Lover's Key, Florida

Lover's Key, Florida
I WILL FIND OTHER SEAS.

Wednesday, February 15, 2012

COINCIDENCE?

I've talked about this in bits and pieces.  This is the whole story:


It's  about events that transpired on the nights of January 27 and 28, 2012.

I’ve enjoyed many live performances at the Ark, and this year decided it was time to provide them some support in the form of a paid membership.  One of the perks of that membership was being able to purchase tickets for the Ann Arbor Folk  Festival, which took place on the two dates mentioned above.  I bought the tickets well in advance, and, thinking that either my son or my brother might enjoy attending with me, I bought two tickets for each night.  The event was at Hill Auditorium.

On the first night neither my son nor my brother was able to attend with me, so I sold the extra ticket and attended alone.  I arrived early and promptly headed into the auditorium.  As I sat alone in my seat, waiting for the entertainment to begin, I couldn’t help but remember several performances Gwen and I had seen there—at Christmas with the grandkid, The Nutcracker;  a gathering of my brothers and sisters when we saw Garrison Keillor and his Prairie Home Companion show.  One of the more memorable performers we saw there was John Denver, before he became famous and a folk icon.  When we saw him it was just him and his guitar, alone on the big stage.  I longed for Gwen to be sitting in the seat next to me.  After 50 years of attending events with the one who completed me, although I know it is important to get out and do things on my own, it is not easy, and a now familiar melancholy feeling came over me.  “This show better be good,” I thought to myself.

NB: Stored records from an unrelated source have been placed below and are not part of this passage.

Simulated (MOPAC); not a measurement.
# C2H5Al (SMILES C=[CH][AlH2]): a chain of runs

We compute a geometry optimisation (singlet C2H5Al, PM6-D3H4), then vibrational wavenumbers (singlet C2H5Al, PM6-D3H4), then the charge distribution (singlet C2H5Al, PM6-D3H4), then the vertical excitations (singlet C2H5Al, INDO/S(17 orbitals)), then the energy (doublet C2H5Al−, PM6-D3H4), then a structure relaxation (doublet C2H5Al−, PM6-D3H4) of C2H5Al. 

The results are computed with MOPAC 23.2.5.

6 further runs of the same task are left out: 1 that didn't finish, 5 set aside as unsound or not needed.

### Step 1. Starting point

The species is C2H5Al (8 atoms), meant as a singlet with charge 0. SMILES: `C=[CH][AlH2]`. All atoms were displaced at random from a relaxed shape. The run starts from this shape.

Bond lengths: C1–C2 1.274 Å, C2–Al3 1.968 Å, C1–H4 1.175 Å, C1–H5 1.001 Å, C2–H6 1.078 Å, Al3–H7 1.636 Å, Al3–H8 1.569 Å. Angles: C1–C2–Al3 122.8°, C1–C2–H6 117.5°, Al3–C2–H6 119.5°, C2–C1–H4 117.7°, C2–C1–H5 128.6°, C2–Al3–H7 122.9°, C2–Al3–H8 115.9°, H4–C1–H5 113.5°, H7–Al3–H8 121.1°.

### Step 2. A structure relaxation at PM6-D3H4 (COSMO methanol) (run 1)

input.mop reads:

A short while later a couple, perhaps ten years younger than I, arrived and took the two seats to my right.  I stood up and shook hands with the man and we introduced ourselves.  By then his wife had taken off her wraps and was seated next to me.  I shook her hand and said: “Hi my name is John.”  “Hello,” she said, “my name is Gwen.”  Who says wishes don’t come true?  “That name makes you pretty special to me,” I said, and then explained that my wife’s name was Gwen and that she had died in November of 2011.  They were a delightful couple, and I enjoyed talking with them until the show began.  In the course of that conversation I learned that the Gwen sitting next to me was a bookkeeper.  The year before we married my Gwen worked as a bookkeeper.   “What a coincidence,” we said.


It didn’t end there. . .

On the second night of the Festival I asked my friend Mary to attend with me.  She and I met through a bereavement group in which we participated, and we sometimes attend the same church.  Mary was divorced, and then she met a man named Jim with whom she fell in love.  She and Jim had been in a loving relationship for several years.  Jim died about a month after Gwen did, so we had that in common; learning to live without someone whom we dearly loved.  She is a good friend.

We were looking forward to being entertained by Glenn Campbell, Nanci Griffith and Emmy Lou Harris.  In particular we hoped that Nanci would sing a song that was made famous at the recent Occupy rallies around the country.  Mary, with her sardonic sense of humor, said that it should be the theme song of those of us who never quite know what to say to others when they ask if we are alright.  The song, which Nanci did lustily belt out during her performance, is called Hell No, I’m Not Alright!”

Our seats that night were in the mezzanine, my seat the previous night had been on the main floor.  We found our seats, and I related to Mary the story about having Gwen sitting next to me the night before.  Two people arrived and took the seats next to us.  It was Gwen and her husband!  This was getting stranger by the minute.  We had purchased our tickets at totally different times.  What are the odds that we would be seated next to each other two nights in a row in completely different sections of the auditorium?

No longer amazed at what was occurring, I introduced Mary to Gwen, then turned and introduced Mary to Gwen’s husband.  “Hello,” he said, “my name is Jim.”

Coincidence?  I think not.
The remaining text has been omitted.